I was a bit daunted at the prospect of reading SPQR, Mary Beard’s 608-page epic history of Rome, while also teaching five classes and amidst a hectic tour schedule, but it was so engaging that I found myself pulling it out at bus stops or while waiting for students or tours. The sweeping story from Romulus, founder of Rome, to 3rd-century AD Emperor Caracalla boasts up-to-date archeological and documentary evidence, which made my Forum tours feel fresh and new. Beard also offers a very interesting new proposal for the effective end date of the Roman Empire, traditionally given as 476AD when the Ostrogoths deposed Emperor Romulus Augustus. Beard suggests the date of 212AD, the year Emperor Caracalla extended Roman citizenship to every free inhabitant of the Empire. In one edict, she notes, “30 million provincials became Roman overnight.”
While much has been made in this heated political season about the question of immigration, Beard, from the beginning, focuses on the matter of Roman identity – what it meant to be a “Roman” and how the Romans came to define themselves as they slowly grew to master the
Mediterranean. Beard did, however, get into the twittercage with Big Brexit Brit Arron Banks with hilarious results. SPQR is not a light and easy read—no 140 character chapters here—but it moves quickly and offers many new insights on the history of the Eternal City.
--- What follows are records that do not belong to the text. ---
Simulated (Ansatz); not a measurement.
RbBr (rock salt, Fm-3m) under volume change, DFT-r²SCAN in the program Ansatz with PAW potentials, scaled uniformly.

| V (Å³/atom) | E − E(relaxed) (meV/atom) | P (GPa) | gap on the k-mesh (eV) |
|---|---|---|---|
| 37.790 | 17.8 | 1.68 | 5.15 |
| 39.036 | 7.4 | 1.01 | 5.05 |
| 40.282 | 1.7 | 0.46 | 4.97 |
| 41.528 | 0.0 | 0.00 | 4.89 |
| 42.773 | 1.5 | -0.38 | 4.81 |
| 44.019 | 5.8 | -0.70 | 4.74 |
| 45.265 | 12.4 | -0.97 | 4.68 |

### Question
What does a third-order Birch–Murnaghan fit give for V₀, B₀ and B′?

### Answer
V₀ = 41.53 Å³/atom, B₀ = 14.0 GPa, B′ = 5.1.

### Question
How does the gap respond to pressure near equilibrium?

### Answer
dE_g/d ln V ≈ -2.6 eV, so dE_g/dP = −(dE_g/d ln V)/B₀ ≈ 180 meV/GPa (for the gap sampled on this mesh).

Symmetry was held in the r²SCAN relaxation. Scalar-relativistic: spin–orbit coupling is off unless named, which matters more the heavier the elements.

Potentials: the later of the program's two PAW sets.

My editor at Harcourt once told me that history needs a new rewrite once a generation. The way we understand, absorb and process information changes; historical data increases and some older theories are discredited. In our personality-driven world, readers like to have a single figure as a guide to the story and in SPQR, Beard gives us Marcus Tullius Cicero, a figure that the modern reader can begin to grasp. A “new man,” meaning not from the Roman aristocracy, Cicero used his gifts to make it to the top. A man of ambition and vision, of deep philosophical bent, but also subject to petty self-aggrandizing, Cicero did his best to navigate his love of country, love of comfort and desire for legacy in a crumbling Republic. As Cicero tried to embody the ideal of a Roman citizen, the meaning of Rome was already changing.
The book contains something for everyone: facts and figures of battles, currency and population, but also magnificent moments of literary analysis. The reader learns to delve more deeply into the story of Romulus and Remus, instead of dismissing it as mere myth, and while the inconsistencies of Rome’s own historical record are evident, Beard keeps the reader on track by focusing on a people creating a collective story as well as a government and an administrative system, all the while fighting constant wars.
She thankfully almost never strays into the temptation to make modern political commentary—which I sometimes find hard to resist—and keeps her eye on this amazing people and their remarkable story. The usual suspects all get close examination: the Gracchi, Gaius Marius, Julius Caesar, Augustus and Hadrian, and of course the Pantheon and Coliseum are prominently featured.
I have long appreciated Mary Beard’s literary sensitivity. She loves poems, plays and novels the way I love paintings and sculptures, and as a result I found her discussions of these people and places had certain nuances that made me look at them in a different light. If ancient Rome is a diamond, then Beard’s book is the “princess cut,” allowing light to sparkle from the corners as well as the center.
It took me a while to get to this book, not only because I had little time, but also because I had heard it described as a modernizing of Edward Gibbon’s Decline and Fall of the Roman Empire, which held Christianity responsible in large part for the Fall of Rome, and I dreaded slogging through another antichristian tract. Beard devotes very little time to the Christians as it is clearly not a major interest of hers. Her meticulous scholarship does, however, dip with the entry of Christianity, and the minimal critical apparatus here indicates that this just isn’t the focus of her study. Indeed, for a history that ends in 212AD, she is right to do so; the small sections regarding Christianity will not please students of Christianity, but these minor failing should not keep people from reading the book.
I was particularly pleased to find that in the Venn diagram of how I see history and how Beard sees history there was an important intersection. Instead of blaming the Christians or lead poisoning or barbarian invasions for the Fall of Rome, Beard seems to suggest that Rome ceased to exist when it lost its identity and sense of citizenship. I have long thought that when Rome abandoned its sense of self and allowed ideals and virtues to give way to decadence, and when the government thought to tame its populace by indulging their basest instincts, Romans grew incapable of resisting hardship and suffering when it came upon them in both the form of economic recession and of invasion. They gradually stopped fighting because they didn’t know what they were fighting for. It is nice to know that coming from two opposite ends of the socio/political spectrum, there is a place where minds can meet.